Destin, FL Friday Feb. 6
Sometimes the differing types of activities we do in one day amazes me. First off, if you read yesterday’s blog, you thought we were canoeing today. Nope, postponed one more day. We started out with a nature trail hike around the Adventures Unlimited property and then checked out.
We headed out for, hold on to your hats, the highest natural point in Florida (i.e.,not counting Disney World creations, skyscrapers, etc.) The highest point in Florida, Britton Hill, is 345 feet. (Sixteen states have their lowest point in the state higher than Florida’s highest point.) Britton Hill is just two miles south of the Georgia-Florida state line and 60 miles NE of Milton in the unincorporated community of Lakewood.
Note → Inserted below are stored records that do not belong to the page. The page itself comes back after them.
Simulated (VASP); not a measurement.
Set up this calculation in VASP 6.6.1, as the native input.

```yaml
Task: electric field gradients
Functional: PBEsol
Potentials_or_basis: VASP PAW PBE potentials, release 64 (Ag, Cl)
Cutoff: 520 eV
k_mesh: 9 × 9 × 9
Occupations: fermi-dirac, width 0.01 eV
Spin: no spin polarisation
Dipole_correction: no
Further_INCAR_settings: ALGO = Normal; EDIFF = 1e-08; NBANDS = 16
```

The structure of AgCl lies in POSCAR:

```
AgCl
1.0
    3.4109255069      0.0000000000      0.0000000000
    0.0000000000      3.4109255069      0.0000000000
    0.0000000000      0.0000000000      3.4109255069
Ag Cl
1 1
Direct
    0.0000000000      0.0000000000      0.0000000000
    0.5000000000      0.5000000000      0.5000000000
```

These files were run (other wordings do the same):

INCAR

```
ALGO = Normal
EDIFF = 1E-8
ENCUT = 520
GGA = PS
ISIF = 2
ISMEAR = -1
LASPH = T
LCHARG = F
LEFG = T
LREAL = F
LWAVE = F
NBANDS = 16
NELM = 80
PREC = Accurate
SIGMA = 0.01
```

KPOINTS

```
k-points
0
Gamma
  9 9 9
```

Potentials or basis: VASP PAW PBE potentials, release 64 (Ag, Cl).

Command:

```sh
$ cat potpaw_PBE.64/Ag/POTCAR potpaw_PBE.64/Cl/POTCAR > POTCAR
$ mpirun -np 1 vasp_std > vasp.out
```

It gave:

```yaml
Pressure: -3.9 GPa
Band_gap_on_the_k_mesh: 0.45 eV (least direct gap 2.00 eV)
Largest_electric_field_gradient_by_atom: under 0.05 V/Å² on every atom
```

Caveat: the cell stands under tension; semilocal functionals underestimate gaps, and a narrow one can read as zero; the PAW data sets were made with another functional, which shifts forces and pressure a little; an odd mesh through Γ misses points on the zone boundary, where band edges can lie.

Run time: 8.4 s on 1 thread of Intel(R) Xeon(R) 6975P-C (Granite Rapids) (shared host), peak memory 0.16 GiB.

Why go? Well, why not? We have been to some other state highest points (or at least very close to it) and while it is not an obsession with us, it seemed a somewhat unique goal for the day, given its lack of real elevation. There is a club and a point of pride for people to make all 50 highest points. Obviously, all of them are more of a challenge than is Florida’s. Lakewood Park,home to Britton Hill, has a notebook for people to sign in that they have “conquered” Florida’s highest point. Not too many other people seem to care, the park was deserted when we were there. This part of the state is primarily lumbering and farming; a sawmill in Lakewood closed decades ago.
So after this exciting stop, we moved on to another small Florida town that is not on an ocean beach, DeFuniak Springs. The Muscogee/Creek/Euchee Indians lived in the area and around the springs that feed the lake. The town was established, like many other towns, due to a railroad, the Louisville and Nashville. This town of 5,600 people has several claims to fame.
First, it is home to the only naturally round lake in North America. The lake is about one mile in circumference; we met a woman older than us who has lived here her entire life and walks around the lake three times every day. Second, the town is home to the Florida Chautauqua Association. From 1885 to 1922, the Florida winter Chautauqua was immensely popular and brought fame to the small town. It was revived in 1976 in a shorter format and continues to this day. Third, the local library which is the oldest in the state that was built as a library and still continues to be used as a library.
We did an urban hike, walking around the lake and reading about the historic homes. All of the homes are across the street from the lake. Between Circle Drive and the lake itself, only three buildings were allowed. A Presbyterian church founded by the early Scottish settlers, the library, and the Chautauqua main building. The local history museum was open so we made a quick visit. I noted that there was no high school for black Americans until the 1930s. It closed in 1969, 15 years after Brown v. Board of Education.
And the day of excitement was not over yet! (You do recognize the tongue in cheek language, right?) On our way to Destin, we stopped at Fred Gannon Rocky Bayou State Park and went on two nature walks. The bayou leads to Choctawatchee Bay, a major bay off the Gulf of Mexico separating the island towns like Destin from the mainland.
Besides the exercise and fresh air, Chris and I saw a new, distinctive looking plant, the deer moss. These look like round puffs of a greenish white sponge growing on the forest floor. They were everywhere and it seems the lichen is a combination of alga and fungus working symbiotically. The ones we saw were 75-100 years old and are a major factor in stabilizing sand. Since lichen are sensitive to air pollution, the fact that they are growing here is one indicator of decent air quality. And finally, there was one surprise-see picture below.
We left the park after our walks and made it to our lodging for the next four nights, a Courtyard in Destin. More adventures await.